Initially, the rankings were expected to be released April 18. Then on April 14, the publication announced that the release would be pushed back to April 25.

A subsequent U.S. News & World Report announcement April 19, shared in a post on the TaxProf Blog, stated that the ratings release date was again pushed back. As of April 20, no specific release date was shared by U.S. News & World Report, according to the post.

Law.com reports that Harvard Law School and the University of California at Berkeley School of Law told U.S. News & World Report that there are discrepancies in the data, and it does not match what was reported to the ABA Section of Legal Education and Admissions to the Bar. One discrepancy dealt with how employment would be counted for people in full-time graduate programs, according to Law.com.

Both schools previously stated that they would boycott the rankings. According to U.S. News & World Report, that meant that they would rely on public data from the ABA for rankings metrics.

A communication from U.S. News & World Report explains that schools have the opportunity to review data before it is released. The delays follow a rankings preview released April 11, as well as years of criticism from various law schools.

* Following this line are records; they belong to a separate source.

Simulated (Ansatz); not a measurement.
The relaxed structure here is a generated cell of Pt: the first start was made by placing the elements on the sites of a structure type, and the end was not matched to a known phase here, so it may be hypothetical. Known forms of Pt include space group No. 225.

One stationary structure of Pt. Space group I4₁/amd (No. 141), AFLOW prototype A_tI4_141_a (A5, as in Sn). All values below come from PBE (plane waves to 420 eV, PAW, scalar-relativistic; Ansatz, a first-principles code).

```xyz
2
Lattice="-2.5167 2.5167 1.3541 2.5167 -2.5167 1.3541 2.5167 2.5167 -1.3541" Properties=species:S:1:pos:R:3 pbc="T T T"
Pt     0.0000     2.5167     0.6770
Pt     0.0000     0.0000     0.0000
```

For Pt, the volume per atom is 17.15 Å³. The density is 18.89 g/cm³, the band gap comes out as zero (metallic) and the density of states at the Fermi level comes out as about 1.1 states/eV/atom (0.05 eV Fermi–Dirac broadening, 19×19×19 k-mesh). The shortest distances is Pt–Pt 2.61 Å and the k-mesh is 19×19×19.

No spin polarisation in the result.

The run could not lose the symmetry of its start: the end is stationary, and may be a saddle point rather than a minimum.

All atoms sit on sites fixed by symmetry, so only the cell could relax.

Mike Spivey, a law school admissions consultant, wrote about three possible scenarios for the delay on his blog. It could be that the data is correct, and U.S. News & World Report is taking the time to listen to graduate school concerns, he wrote. Or there may be data errors, which are being fixed.

“This scenario is the one consuming the attention of law schools, and for good reason, as this would mean the place they think they are ranked may very well change. An error in how employment is calculated or bar passage, etc., would change the data for every single school, including those in the already publicly available top 14,” Spivey wrote.

A third scenario, which Spivey admits is unlikely, is that U.S. News & World Report is being bullied by certain schools to change their rankings.

Paul Caron, the dean of the Pepperdine University Rick J. Caruso School of Law, wrote on TaxProf Blog that bar passage rates for first-time test-takers are used to calculate rankings. According to Caron, U.S. News & World Report may have pulled bar passage data from an ABA spreadsheet, which included language that corrected information could be found on the ABA’s website.

“I wonder if U.S. News relied on the ABA bar passage spreadsheet without checking the ABA site for corrected data for updated bar passage information for each of the 196 law schools,” Caron wrote.

Updated April 20 at 12:10 p.m. to add information about the additional publication delay.